Wall Street off to worst New Year start in 25 years
03 Jan 2008
US blue-chip stocks suffered their worst start to a new year in 25 years on Wednesday 2 December, after an index of manufacturing fell sharply, raising fears that the US economy is slowing more than expected.
The Institute for Supply Management (ISM) survey showed that manufacturing was unexpectedly weak in December. The ISM index fell 3.1 percentage points to 47.7 last month, against expectations it would be little changed. In index of 50 is the line between growth and contraction.
Energy stocks were the lone bright spot in a sea of red as crude oil prices touched $100 a barrel. But the hike in crude battered a broad range of transport and industrial companies.
The Dow Jones Industrial Average fell 1.7 per cent to 13,043.96 points, its worst percentage decline on the first trading day of a year since 1983. The S&P 500 closed 1.4 per cent lower at 1,447.16 and the Nasdaq Composite shed 1.6 per cent to 2,609.63.
Analysts say there is little the US Federal Reserve can do, caught as it is between a rock and a hard place, trying to fight inflation at the same time as dealing with the slowdown in US growth.

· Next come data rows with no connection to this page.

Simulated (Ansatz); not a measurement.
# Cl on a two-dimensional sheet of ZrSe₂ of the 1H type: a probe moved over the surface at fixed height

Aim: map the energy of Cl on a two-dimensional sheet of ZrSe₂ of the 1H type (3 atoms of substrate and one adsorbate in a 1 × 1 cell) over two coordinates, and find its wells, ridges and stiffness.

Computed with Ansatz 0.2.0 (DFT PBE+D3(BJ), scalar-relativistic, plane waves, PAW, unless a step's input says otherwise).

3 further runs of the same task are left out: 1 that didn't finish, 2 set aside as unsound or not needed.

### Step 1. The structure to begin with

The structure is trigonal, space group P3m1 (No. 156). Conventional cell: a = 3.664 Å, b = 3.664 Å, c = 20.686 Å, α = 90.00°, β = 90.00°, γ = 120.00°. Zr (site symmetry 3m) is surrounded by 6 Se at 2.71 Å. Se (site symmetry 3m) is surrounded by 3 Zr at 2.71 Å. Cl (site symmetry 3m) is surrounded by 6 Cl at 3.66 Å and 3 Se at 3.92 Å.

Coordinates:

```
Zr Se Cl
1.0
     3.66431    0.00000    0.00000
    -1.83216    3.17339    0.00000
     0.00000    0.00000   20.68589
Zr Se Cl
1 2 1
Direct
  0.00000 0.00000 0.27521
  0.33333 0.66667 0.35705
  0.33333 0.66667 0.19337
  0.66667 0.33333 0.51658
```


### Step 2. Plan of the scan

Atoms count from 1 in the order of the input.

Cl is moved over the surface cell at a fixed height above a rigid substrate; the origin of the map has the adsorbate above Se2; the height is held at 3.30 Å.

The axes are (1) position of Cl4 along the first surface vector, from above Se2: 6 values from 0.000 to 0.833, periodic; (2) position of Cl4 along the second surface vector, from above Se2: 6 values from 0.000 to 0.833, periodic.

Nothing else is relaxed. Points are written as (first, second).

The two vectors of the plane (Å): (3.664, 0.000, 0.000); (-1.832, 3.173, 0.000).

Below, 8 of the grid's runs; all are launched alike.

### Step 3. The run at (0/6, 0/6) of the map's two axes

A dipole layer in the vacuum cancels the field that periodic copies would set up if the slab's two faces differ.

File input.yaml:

The minutes of the Fed's open market committee's December meeting emphasised the difficulty of "unusually uncertain" economic conditions and indicated the Fed remained "exceptionally alert" to the possible need for further rate cuts. The futures market has fully priced in a 25 basis point cut at the end of this month, compared with a 68 per cent chance just a week ago.
Technology stocks were particularly weak after Banc of America Securities (BofA) downgraded eight companies - three of them to 'sell' - saying a cyclical recovery had run its course, while inventories had risen above equilibrium levels.
In the chip sector, BofA analyst Sumit Dhanda cut Intel to 'neutral' and told investors to sell shares in Advanced Micro Devices (AMD). The PHLX semiconductor sector index lost 2.9 per cent to 396.34.
Qualcomm fell 2.4 per cent to $38.39 after it said it expected an "immediate short-term impact" from a court ruling that it must halt chip sales that infringe patents belonging to Broadcom, which gained 1.5 per cent to $26.52.
Amazon outperformed after Citigroup told investors to buy the shares citing expectations of strong revenue growth and margin expansion. The shares gained 3.9 per cent to $96.25.
Transport groups struggled as oil prices soared and after JP Morgan downgraded FedEx from 'overweight' to 'neutral' because of weak freight demand and high fuel costs. FedEx shares fell 3.9 per cent to $86.16.
Trucking company YRC Worldwide fell a staggering 9.7 per cent to $15.43, after it warned that it expected to incur charges in the fourth quarter related to previous acquisitions. Goodyear Tire & Rubber fell 5 per cent to $26.82 after Goldman Sachs said that cost inflation was acting as a large offset to cost savings activity.
Restaurant chains were down after Bear Stearns downgraded the sector to 'underweight'. Analyst Joseph Buckley cut Starbucks to 'peer perform' from 'outperform', because he expects less affluent consumers will start to feel the pinch of high coffee prices. The stock fell 5.7 per cent to $19.31.
Manufacturing shares declined after the ISM report and as Citi downgraded industrial conglomerate Textron to "hold" from "buy", its shares fell 6.3 per cent to $66.81. Financials, too, fell sharply after National City announced it would slash its dividend by almost 50 per cent and planned to raise more capital to cope with credit market turmoil. The S&P investment bank index shed 3.5 per cent with Morgan Stanley, down 4.1 per cent at $50.95 and Lehman Brothers 5 per cent lower at $62.19.
But as oil prices rose, energy stocks benefited. Transocean, the world's largest offshore drilling company gained 2 per cent to $145.95. Fears of recession also bolstered gold. Newmont Mining, the world's second largest gold producer, rose 7.3 per cent to $52.39. It was the best performer on the S&P, as gold prices surged to a record high.